My greatest fear in relationship is that she leaves. She leaves and my life is destroyed.
This fear comes from my childhood. I have idyllic memories of my early childhood. I remember my parents being head-over-heels in love with each other. I remember being head-over-heels in love with both of them, with my family.
Then, I remember my mom yelling at my dad. Then she left. It was as though my heart was ripped from my chest.
I remember witnessing my father's pain, first hand, the sorrow, the helplessness. He seemed pitiful, powerless, pathetic, and I felt the same way. I was even more pathetic and powerless. I could feel it.
As an adult, doing shadow work, I see how I internalized the feeling of shame and helplessness that I felt from my dad. Small children are unable to distinguish "feeling bad" from "being bad". The story that I took away from this life-shattering process was that it was because I was "bad" that my mom left, that my life was ruined.
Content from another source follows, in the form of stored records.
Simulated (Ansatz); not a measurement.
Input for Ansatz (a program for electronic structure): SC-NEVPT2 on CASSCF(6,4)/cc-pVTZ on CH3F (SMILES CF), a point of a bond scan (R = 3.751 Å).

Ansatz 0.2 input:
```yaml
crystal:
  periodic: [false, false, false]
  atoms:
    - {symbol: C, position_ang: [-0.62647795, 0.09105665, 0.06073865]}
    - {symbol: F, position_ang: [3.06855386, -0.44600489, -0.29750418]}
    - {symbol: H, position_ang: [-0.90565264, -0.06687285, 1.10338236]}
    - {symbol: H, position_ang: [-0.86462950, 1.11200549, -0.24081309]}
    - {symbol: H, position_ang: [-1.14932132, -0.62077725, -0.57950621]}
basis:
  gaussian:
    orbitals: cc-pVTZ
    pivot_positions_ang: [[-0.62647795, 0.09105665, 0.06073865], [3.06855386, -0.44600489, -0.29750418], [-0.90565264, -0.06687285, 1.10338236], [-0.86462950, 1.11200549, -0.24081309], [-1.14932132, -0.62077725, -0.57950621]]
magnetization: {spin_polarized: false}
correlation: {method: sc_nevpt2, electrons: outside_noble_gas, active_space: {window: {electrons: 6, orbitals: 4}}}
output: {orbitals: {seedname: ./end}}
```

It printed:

It wasn't an intellectual or conscious understanding. It was something I felt in my gut, that I encoded in my subconscious, then buried.
Looking back, I can see the way that this fear shaped my relationships. Early on, I would charm women and lure them in to fill the void; but I would not let myself be vulnerable. I would not open up. I would not allow myself to fall head-over-heels in love with them because at some level I knew that if I did, it would mean the pain of loss.
Later, as I learned to let myself be vulnerable, to let myself care, I made efforts to be good. Fighting away that nagging feeling that I was deeply flawed or "bad," I would do everything in my power to be the perfect boyfriend, the perfect husband. At some level, I felt that if I was good enough, I could keep her from leaving me. I could prove to her that I was "good" and not "bad".
When I did all the good things, she was delighted and I was validated. She would tell me how great I was and I would feel good. Her reassurance would push away the fear. This was my codependence cycle.
But being "good" was exhausting. It was different than just "being me." So I would crave ways to break out of the mold, break out of the role to find some escape. The moments in which I found escape, were the moments that my partner resented me. No matter how clear I was with my communication, or how much I felt I was in-control, there was always something that made her angry, uncomfortable. I suspect it was because I was being someone other than the "good" person that she had chosen to be with.
She would get angry. She would leave. My greatest fear would come true. I would feel like my world was crumbling around me.
When she came back I would vow to be "good" again. But I resented her for hurting me, for not letting me have my relief.
Being "good" became more tiresome. My need for escape became stronger. I would push the boundaries further. She would get more angry. I would become more resentful but would keep trying to be "good." Thus the relationship spiraled into demise. Thus I created my own deepest fear.
For me, salvation came in letting go of the idea of "being good". This took many forms. My coach pushed me to look at the "bad" part of myself. I did men's work and shadow work where we dove into all the messy imperfection of my true self. I experimented with BDSM where I could be brutal, domineering, and really "bad" and she LOVED it. I found a partner who was able to hold me lovingly in all my messy imperfection.
As it turns out, I'm not that bad.
The more of myself that I accept, the more free I am to just be me, the less codependent my relationships become.
It's a slow process, and the old dynamic still comes back. Recently, something upset my partner (she has her own fears and triggers). Rather than having a big fight, she chose to take some time for herself, to give us space. But all I saw was her getting mad, and her leaving. My world started to crumble around me.
Fortunately, she was able to tell me that it was not about me. The work that I have done helped me regain my wits. With a little time and reflection we were able to see the deeper beauty in each of us.
Each person has their own deepest fear. Each person has their own triggers and shadow work to address. Each person has their own ways of questioning their own value, and their own path to fully honoring their beauty and power. Each person has their own process for learning to love more fully.
Doing this work is slow. At first, it might seem useless or invisible. But as you fill your heart with love and acceptance, your world begins to change around you. Your life gets filled with more joy, love, and play. You look around at your life and think "Fuck Yes!" You feel more confident and can't help but swagger a little in everything you do. The world responds to this type of energy. Beauty is all around you, within you. You realize that you are beauty. You realize that you are divine.